Markets regulator Sebi has imposed a fine of Rs 15 lakh on three entities for failing to submit information in a case related to IPO of Ravi Kumar Distilleries Ltd (RKDL).
In three separate orders, the Securities and Exchange Board of India (Sebi) imposed a penalty of Rs 5 lakh each on Everready Marketing Pvt Ltd, Udaybhai Prabhudas Shah and S5 Trading Pvt Ltd.
It was alleged in the investigation report that RKDL along with other connected entities which also includes these three entities had siphoned of the IPO (Initial Public Offering) proceeds of RKDL to the tune of Rs 33.83 crores and the information regarding alleged siphoning was sought by the investigating authority from the noticees (Everready Marketing, Udaybhai Shah and S5 Trading) through the summons in January 2014 and June 2014.

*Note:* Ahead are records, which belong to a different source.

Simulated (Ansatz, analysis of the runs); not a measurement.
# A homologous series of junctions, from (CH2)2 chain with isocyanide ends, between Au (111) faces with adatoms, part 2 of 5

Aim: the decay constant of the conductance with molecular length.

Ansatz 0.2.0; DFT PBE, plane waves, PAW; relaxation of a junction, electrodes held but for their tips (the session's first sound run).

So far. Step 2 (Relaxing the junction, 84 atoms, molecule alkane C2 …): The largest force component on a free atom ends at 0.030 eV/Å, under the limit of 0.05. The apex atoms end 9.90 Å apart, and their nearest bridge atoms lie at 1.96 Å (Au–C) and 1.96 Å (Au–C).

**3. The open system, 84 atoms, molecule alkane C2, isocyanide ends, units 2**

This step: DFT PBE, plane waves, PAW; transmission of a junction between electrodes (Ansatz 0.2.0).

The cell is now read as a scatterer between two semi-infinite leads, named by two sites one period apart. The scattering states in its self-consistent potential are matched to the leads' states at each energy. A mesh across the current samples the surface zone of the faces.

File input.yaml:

Through two summons issued in 2014, the regulator had sought information including details of trading carried out by these entities, information regarding receipt of Rs 1 crore each by the entities and subsequent transfer of same amount to their respective stock brokers on the same day to trade in shares of RKDL on the first day of its listing.
However, they failed to submit information and documents sought by the investigating authority (IA) and thereby violated Sebi norms, the regulator said in an order dated June, 29 2018.
"The information sought from the noticees vide summons dated January 29, 2014 and June 4, 2014 was very relevant and important in unearthing the truth to protect the interest of the investors and punish the manipulators associated with the IPO of RKDL. The failure of the noticees to comply with the two summons issued by the IA has clearly hampered the investigation process", said adjudicating officer Suresh B Menon in a similarly worded orders.